What are the bytes of the request? In particular, make sure it includes the following:

1) "Content-Type: application/x-www-form-urlencoded; charset=ISO-8859-1"
2) nothing but ISO-8859-1
 
Here is my action:

  val inboundMessageForm = Form(
    mapping(
      "html" -> text)(InboundMessage.apply)(InboundMessage.unapply))

You can't solve the problem here, because it's impossible to convert perfectly from Array[Byte] to String back to Array[Byte]. Converting to String replaces invalid characters with alternate ones; in other words, it's lossy.

In this case, Play parsed the request in the wrong character set--most likely UTF-8. It is impossible for you to retrieve the original bytes from the Form.

What you need to do is tell Play to use the different encoding when it parses your request. You do that by sending the Content-Type header with the request.

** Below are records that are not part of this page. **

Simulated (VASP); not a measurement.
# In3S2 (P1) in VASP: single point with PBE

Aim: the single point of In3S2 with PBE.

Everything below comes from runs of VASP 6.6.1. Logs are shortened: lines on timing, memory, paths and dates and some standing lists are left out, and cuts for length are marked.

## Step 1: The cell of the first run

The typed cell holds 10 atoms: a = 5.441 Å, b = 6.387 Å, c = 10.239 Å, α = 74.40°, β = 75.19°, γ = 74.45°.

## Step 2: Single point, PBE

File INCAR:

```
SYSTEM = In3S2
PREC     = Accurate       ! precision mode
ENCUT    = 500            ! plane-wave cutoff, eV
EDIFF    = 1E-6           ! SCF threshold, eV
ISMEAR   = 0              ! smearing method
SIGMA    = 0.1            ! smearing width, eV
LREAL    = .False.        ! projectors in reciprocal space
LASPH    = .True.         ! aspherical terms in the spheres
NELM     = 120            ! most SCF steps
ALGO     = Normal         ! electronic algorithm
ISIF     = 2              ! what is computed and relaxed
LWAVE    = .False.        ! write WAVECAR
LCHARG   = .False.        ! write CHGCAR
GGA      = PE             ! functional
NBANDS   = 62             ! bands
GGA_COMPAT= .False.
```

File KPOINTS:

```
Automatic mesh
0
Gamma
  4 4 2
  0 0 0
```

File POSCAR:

In other words: it's a bug in your client, not in Play. Don't do any conversion in Play.

Enjoy life,
Adam

daniel...@elo7.com

unread,
Apr 18, 2013, 3:48:37 PM4/18/13
to play-fr...@googlegroups.com
Actually I don't have much control over my client's code. :-(

I'm using SendGrid InboundParse client.


It calls my web service and the only thing he send to me is an HTTP parameter telling which encode it uses for each other parameters.
For example:
it sends me "subject" and "text" parameter
then, in the "charsets" parameter it tells me the encoding for the other ones. 
[charsets] => {"subject":"UTF-8","text":"iso-8859-1"}

Is there any elegant way to "hack" play, making it to parse the parameters according to the charsets entries?

I know this is not HTTP standard, but it is a requirement for my application.

Thanks!!!

Adam Hooper

unread,
Apr 18, 2013, 6:15:37 PM4/18/13
to play-fr...@googlegroups.com
On Thursday, April 18, 2013 3:48:37 PM UTC-4, daniel...@elo7.com wrote:
It calls my web service and the only thing he send to me is an HTTP parameter telling which encode it uses for each other parameters.
For example:
it sends me "subject" and "text" parameter
then, in the "charsets" parameter it tells me the encoding for the other ones. 
[charsets] => {"subject":"UTF-8","text":"iso-8859-1"}

Is there any elegant way to "hack" play, making it to parse the parameters according to the charsets entries?

I don't understand how one parameter can describe the character set of another parameter--the "charset" parameters needs to be decoded first, but how can you read it when it doesn't have a character set?

Are these requests double-encoded? multipart-encoded?

Could you post an example request, e.g., as text and as output of "xxd"?
 
I know this is not HTTP standard, but it is a requirement for my application.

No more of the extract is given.